Section 61.508, headed "Priority," provides, "If a question of existence or exercise of jurisdiction under this part is raised in a child custody proceeding, the question, upon request of a party, must be given priority on the calendar and handled expeditiously."
On February 9, 2024, the trial court sua sponte issued an order relinquishing jurisdiction of this custody proceeding to the North Carolina court based on section 61.520(1), Florida Statutes (2024), ruling that North Carolina was a more convenient forum-no mention was made in the order to the Aunt's emergency or expedited motions. The trial court found that under the UCCJEA, a court with jurisdiction over a custody cause may decline to exercise that jurisdiction if it finds that the court of another state is a more appropriate forum.

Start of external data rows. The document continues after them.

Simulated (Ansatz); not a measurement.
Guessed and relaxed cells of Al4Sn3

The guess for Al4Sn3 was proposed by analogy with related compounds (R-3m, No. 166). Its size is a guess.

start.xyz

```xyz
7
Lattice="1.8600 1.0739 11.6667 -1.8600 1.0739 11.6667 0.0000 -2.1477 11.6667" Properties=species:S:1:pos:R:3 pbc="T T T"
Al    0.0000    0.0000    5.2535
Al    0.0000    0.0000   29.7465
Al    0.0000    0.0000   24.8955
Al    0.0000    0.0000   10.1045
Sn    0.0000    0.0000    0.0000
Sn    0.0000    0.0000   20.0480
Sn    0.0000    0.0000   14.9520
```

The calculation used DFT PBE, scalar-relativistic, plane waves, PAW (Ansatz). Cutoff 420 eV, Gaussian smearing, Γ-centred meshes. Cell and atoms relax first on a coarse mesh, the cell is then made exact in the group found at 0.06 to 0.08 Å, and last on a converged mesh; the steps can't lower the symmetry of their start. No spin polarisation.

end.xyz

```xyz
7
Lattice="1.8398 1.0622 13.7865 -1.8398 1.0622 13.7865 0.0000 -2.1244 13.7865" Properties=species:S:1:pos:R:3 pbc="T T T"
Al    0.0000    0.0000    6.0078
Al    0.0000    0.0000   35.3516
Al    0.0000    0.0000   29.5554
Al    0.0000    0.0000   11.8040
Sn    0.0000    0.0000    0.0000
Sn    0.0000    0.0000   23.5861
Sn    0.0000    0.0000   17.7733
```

The trial judge who entered the order relinquishing jurisdiction was not the same trial judge who entered the January 16, 2024, order granting temporary child custody to the Aunt.
The Aunt argues that the trial court violated her due process rights when it entered the order relinquishing jurisdiction to the North Carolina court without granting her notice and an opportunity to be heard at an evidentiary hearing. The child's parents, the Appellees, both filed concessions of error requesting the order relinquishing jurisdiction be reversed and a hearing held on the Aunt's motion.
II.
We review de novo the question of whether a trial court has violated a party's due process rights. A.R. v. Dep't of Child. &Fams., 336 So.3d 830, 833 (Fla. 2d DCA 2022) (quoting Dobson v. U.S. Nat'l Ass'n, 217 So.3d 1173, 1174 (Fla. 5th DCA 2017)); see also Williams v. Sapp, 255 So.3d 912, 914 (Fla. 1st DCA 2018) ("Appellate courts review possible due process violations in family law cases de novo." (citing Dep't of Revenue ex rel. Thorman v. Holley, 86 So.3d 1199, 1204 (Fla. 1st DCA 2012)). We answer that question in the affirmative for the reasons stated below.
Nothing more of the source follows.